At least for now, support for Roethlisberger appears to remain strong in the corporate world, and particularly in Pittsburgh, where he's led the Steelers to two Super Bowl victories in the past four seasons. This comes in the wake of Andrea McNulty, a 31-year-old Lake Tahoe casino hostess, filing a civil lawsuit alleging Roethlisberger raped her in a hotel penthouse while he was in Nevada for a celebrity golf tournament in July 2008.
"Our view is we're going full speed ahead with the [ad] campaign," said Jeff Hennion, executive vice president and chief marketing officer for Pittsburgh-based Dick's Sporting Goods. "We need to let the legal proceedings play out. And until there is a point where there is some closure to the legal proceedings, there is no reason for us to make any change in the campaign.
"You have to understand that we live in Pittsburgh, so we're kind of in the eye of the media storm over the last week. We worked with Ben for years on a number of different projects. Like everybody, as people who live in Pittsburgh and know Ben, we were surprised, and we're just trying to keep up with the story.''
Hennion said there was never consideration of pulling Roethlisberger from the ad campaign before its national debut Thursday. As of Friday afternoon, he said reaction to the campaign was 90 percent favorable.
The sporting goods company is the title sponsor for what is billed as Dick's Sporting Goods/ESPN Football Kickoff Week, which is the lead-up to the opening of the college football season on the sports cable network. Dick's also has partnered with Nike in the multiplatform campaign. One of the featured games will be the first at the new Dallas Cowboys stadium, promoted as Dick's Sporting Goods/Cowboys Classic.
Roethlisberger and two other NFL All-Pros -- Houston Texans wide receiver Andre Johnson and Oakland Raiders cornerback Nnamdi Asomugha -- appear in the Dick's ad campaign, which runs through Labor Day. Roethlisberger, one of the leading faces of the NFL, also is featured on the cover of catalogues mailed out this week by Dick's Sporting Goods.
"Those TV ads are probably the best public vote of confidence he could have,'' said Scott Becher, president of Sports & Sponsorships, a national sports marketing agency. "He's got a large company staking its reputation on their belief that he is OK, saying that he is a good guy. That kind of very visible support is helpful to his image.
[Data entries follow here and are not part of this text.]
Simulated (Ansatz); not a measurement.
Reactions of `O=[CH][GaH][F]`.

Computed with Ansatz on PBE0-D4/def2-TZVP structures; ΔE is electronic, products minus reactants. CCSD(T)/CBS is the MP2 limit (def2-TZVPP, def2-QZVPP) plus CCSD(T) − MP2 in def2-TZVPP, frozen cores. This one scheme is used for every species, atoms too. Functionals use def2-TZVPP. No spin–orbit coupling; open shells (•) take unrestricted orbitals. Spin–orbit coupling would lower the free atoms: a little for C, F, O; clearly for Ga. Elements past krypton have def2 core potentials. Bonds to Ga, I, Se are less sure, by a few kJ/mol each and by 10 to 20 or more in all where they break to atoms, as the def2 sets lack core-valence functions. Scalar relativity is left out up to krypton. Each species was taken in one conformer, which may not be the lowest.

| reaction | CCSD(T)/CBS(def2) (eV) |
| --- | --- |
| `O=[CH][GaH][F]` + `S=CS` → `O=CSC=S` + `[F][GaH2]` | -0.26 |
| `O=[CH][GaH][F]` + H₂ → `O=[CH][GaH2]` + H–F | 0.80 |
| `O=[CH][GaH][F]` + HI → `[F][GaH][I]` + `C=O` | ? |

"They could have pulled those [commercials] in a heartbeat. So that is bold."
Since he led the Steelers to the first of his two Super Bowl wins in 2006, Roethlisberger has been hugely popular in western Pennsylvania and throughout the league. His name is plastered on everything in Pittsburgh, from a barbecue sauce (Big Ben's BBQ Sauce) to the "Roethlisburgers" being sold at a sandwich joint.
PLB Sports in Pittsburgh also sells Roethlisberger's Big Ben's Beef Jerky -- both original and teriyaki flavored. To coincide with the start of NFL training camp, the line is being extended with the introduction of a peppered beef jerky.
"Everything is fine and status quo," said Ty Ballou, president of PLB Sports. "Ben is probably one of the most popular athletes we deal with. He has done extremely well. So nothing has changed. I just hope this gets resolved and it comes to a good ending."